“Make sure you pay your taxes,” former President Richard Nixon told David Frost in a television interview in 1977. “Otherwise, you can get in a lot of trouble.”
If Nixon were advising presidential candidates today, he might add: “And release your tax returns.”
Since President Trump took office, dozens of states, including Virginia, have considered — and rejected — requiring presidential candidates to release their tax returns in order to appear on state ballots.
But California Gov. Gavin Newsom, a Democrat, Tuesday signed the Presidential Tax Transparency and Accountability Act, which passed on party line votes in the legislature.
To appear on the Democratic or Republican primary ballot, presidential and gubernatorial candidates now must release five years of tax returns, which will be posted online.

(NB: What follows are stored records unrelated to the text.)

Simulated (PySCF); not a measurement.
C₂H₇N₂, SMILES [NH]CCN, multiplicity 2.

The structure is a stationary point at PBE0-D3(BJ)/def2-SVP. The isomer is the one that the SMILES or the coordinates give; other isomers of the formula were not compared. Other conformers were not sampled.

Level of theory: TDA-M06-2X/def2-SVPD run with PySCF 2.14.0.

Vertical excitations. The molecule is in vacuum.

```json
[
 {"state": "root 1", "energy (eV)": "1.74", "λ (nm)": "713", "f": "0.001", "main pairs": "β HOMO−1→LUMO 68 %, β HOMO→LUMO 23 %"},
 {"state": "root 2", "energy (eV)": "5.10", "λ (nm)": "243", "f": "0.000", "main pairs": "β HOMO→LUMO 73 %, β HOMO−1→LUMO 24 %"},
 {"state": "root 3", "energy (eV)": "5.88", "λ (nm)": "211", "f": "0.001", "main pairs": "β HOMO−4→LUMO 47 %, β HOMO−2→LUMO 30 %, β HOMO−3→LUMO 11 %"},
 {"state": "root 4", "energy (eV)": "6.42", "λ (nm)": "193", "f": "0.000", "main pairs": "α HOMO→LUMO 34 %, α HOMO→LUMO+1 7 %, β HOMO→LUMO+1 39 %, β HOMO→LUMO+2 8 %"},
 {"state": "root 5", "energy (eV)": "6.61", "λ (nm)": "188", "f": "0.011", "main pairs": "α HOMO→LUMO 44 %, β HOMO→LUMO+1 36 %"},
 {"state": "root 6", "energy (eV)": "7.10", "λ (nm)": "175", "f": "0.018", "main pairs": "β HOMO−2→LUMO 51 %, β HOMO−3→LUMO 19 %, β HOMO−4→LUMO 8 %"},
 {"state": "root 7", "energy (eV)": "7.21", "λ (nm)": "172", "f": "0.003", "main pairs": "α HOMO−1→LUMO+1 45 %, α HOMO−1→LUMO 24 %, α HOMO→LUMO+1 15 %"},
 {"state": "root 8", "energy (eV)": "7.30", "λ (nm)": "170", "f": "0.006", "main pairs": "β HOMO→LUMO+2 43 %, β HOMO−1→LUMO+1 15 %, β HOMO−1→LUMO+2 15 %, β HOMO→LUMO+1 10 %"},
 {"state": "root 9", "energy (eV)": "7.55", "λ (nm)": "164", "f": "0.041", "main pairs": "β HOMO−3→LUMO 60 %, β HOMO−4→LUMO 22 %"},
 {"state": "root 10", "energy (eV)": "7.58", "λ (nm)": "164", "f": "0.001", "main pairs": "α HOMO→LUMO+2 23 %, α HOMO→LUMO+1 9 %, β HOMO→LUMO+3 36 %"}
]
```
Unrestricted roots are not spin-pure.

“These are extraordinary times and states have a legal and moral duty to do everything in their power to ensure leaders seeking the highest offices meet minimal standards, and to restore public confidence,” Newsom said in a signing statement.
See you in court, replied the Trump campaign, which contends the new law is unconstitutional.
Gov. Jerry Brown, a Democrat, vetoed a very similar bill in 2017, warning of a slippery slope. Next time, it could be a red state demanding a birth certificate or health records, Brown warned.
If the law withstands judicial scrutiny, Trump must release his returns by November for the March 3 primary. The law does not affect the general election in November 2020.
Trump says voters elected him even though he refused to release his returns. He has a point. If voters cared, they could have flocked to rival Jeb Bush, who set a record by releasing 33 years of tax returns in 2016.
The Constitution lists only three qualifications for president: at least 35 years old, a citizen born in the United States and a resident in the United States for at least 14 years. So how did we get here?
The Constitution also gives states authority to decide how their electors are chosen. Each state writes its own laws setting the rules for candidates to appear on state ballots, such as petitions with signatures of a certain number of registered voters.
Federal courts have struck down several state laws involving congressional elections, including term limits. The California law raises questions about what restrictions states can place on presidential candidates.
We see the tax returns of presidential candidates and presidents because of a tradition that began after a scandal involving Nixon, according to Joseph J. Thorndike, director of the tax history project of Tax Analysts and author of several books on taxation, who appeared before a congressional panel in February.
Newspapers published stories based on leaks of details of Nixon’s tax returns, showing he had paid just $792 in federal income taxes in 1970 and $873 in 1971.
“People have got to know whether or not their president is a crook,” Nixon said at a newspaper editors’ convention in November 1973. “Well, I am not a crook.”
Three weeks later, he voluntarily released four years of tax returns to reporters and asked the Joint Committee on Taxation, Congress’ nonpartisan tax experts, to examine them.
The committee’s audit identified an improper deduction for his gift of his vice presidential papers to the National Archives as well as incorrect capital gains treatment on the sales of his apartment in New York and part of his property in San Clemente, Calif. The president owed $476,451 in back taxes and interest.
To this day, no one knows if Nixon paid up. No check was publicly shown, Nixon resigned because of Watergate and President Gerald Ford granted him a full pardon.
But since 1977, IRS policy has required an audit of every tax return filed by a sitting president and vice president, Thorndike said, and every president from Jimmy Carter to Barack Obama has released his tax returns during audits.
California’s new law is partisan and punitive fans, and it could backfire on Democrats. But Nixon was right: Americans do need to know whether their president is a crook. Like his predecessors, Trump should have released his tax returns, and he should do so now.